General Elections and was, therefore, not able to effectively discharge his duties as a lawyer to his clients.

The applicant reinforces the above submissions in his further affidavit dated 28th January, 2014, in support of the application as follows:

“7. That on the 21st March 2012, I made a down payment of kshs. 200,000 to the aforesaid firm vide RTGS transfer form annexed hereto and marked as DB(2);

9. M/s Gordon Ogola had recommended that I instruct the said firm to handle the matter, since he did not have enough capacity in his office to deal with the matter;

10. That I personally carried all the files and documents to the firm of Ochieng, Onyango, Kibet and Ohaga Advocates and handed them over to Mr. Ochieng.

11. That we agreed that he was to apply for amendment of the decree, and also apply for typed proceedings in HCC No. 137 of 2000, which had been left out of the record of appeal.

13. Since then, Mr. Ochieng could not pick my phone, I severally went to his office but could not meet him, but when we eventually met, he demanded to be paid a certain sum before he could proceed.”

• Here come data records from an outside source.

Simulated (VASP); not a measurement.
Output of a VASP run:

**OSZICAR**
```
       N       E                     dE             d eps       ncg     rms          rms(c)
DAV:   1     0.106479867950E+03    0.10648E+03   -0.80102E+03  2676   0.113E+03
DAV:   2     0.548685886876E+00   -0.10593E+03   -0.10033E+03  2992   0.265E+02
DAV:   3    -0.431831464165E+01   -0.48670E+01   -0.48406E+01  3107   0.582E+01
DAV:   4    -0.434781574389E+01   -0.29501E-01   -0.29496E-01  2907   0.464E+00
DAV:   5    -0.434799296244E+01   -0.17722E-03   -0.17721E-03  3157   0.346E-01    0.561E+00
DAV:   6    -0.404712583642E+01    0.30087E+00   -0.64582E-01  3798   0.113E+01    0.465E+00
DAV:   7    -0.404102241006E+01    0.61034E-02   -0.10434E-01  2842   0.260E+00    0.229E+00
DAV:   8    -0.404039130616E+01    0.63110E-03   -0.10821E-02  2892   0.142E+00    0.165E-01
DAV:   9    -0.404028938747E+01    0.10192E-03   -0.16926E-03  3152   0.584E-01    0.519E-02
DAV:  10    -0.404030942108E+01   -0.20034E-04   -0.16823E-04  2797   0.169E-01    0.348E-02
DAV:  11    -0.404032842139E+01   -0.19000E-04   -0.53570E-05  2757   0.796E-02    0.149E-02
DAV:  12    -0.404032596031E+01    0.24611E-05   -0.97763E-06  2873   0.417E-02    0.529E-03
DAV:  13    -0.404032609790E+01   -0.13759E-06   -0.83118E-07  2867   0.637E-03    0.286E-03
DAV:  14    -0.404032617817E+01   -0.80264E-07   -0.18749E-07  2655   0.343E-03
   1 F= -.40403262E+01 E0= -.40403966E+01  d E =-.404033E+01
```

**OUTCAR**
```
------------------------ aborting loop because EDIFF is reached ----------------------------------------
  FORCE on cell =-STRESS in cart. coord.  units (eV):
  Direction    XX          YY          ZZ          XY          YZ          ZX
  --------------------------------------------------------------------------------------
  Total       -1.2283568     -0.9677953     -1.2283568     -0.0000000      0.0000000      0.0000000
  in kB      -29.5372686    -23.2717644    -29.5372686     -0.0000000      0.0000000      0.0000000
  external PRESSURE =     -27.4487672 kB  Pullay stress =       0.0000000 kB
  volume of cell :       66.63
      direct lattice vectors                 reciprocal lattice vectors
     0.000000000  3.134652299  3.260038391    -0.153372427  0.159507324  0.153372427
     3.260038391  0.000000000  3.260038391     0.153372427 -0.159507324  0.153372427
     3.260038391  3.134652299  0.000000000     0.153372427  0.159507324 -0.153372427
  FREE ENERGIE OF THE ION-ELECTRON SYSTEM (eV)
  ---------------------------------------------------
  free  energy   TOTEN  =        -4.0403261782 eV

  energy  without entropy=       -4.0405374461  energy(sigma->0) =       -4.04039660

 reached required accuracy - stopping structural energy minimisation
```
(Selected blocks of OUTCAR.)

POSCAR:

Counsel further argued that the appeal has high chances of success and that no prejudice or inconvenience would be occasioned to the respondents as the same could be compensated by way of costs.

On their part, Counsel for the Respondents both argued that the delay was inordinate and the explanation offered not plausible. That the record of appeal was struck out on 24th February 2012 while the application to rectify and or amend the decree was made on 4th December 2012, that is a delay of 10 months after the appeal was struck out. Whereas the application to amend the decree was allowed on 24th February, 2013, it took the applicants 5 months and five days to extract the decree on 26th July 2013. That the appeal was struck out on 24th February, 2012 while the instant application was filed on 30th July, 2013, a delay of 516 days. Counsel submitted that such a length of delay is a clear demonstration of indolence on the part of the applicants and a total failure by the applicants to offer a plausible and acceptable explanation. For the above propositions, reliance was placed on

GEORGE ROINE TITUS and ANOTHER v. JOHN P. NANGURAI, CIVIL APPLICATION NO. 331 OF 2000, MAWATT ESTATE LIMITED v. MBWANJI LTD, CIVIL APPLICATION NO. 247 OF 2000, REPUBLIC v. DISTRICT COMMISSIONER MACHAKOS and ANOTHER, CIVIL APPLICATION NO. 263 OF 1990, SAMKEN LIMITED and ANOTHER v. MERCEDES SANCHENZ RAU TUSSEL and ANOTHER, CIVIL APPLICATION NO. 21 OF 1999, and ANTHONY CHUMA GOITI v. KIERU GOITI, (2006) eKLR.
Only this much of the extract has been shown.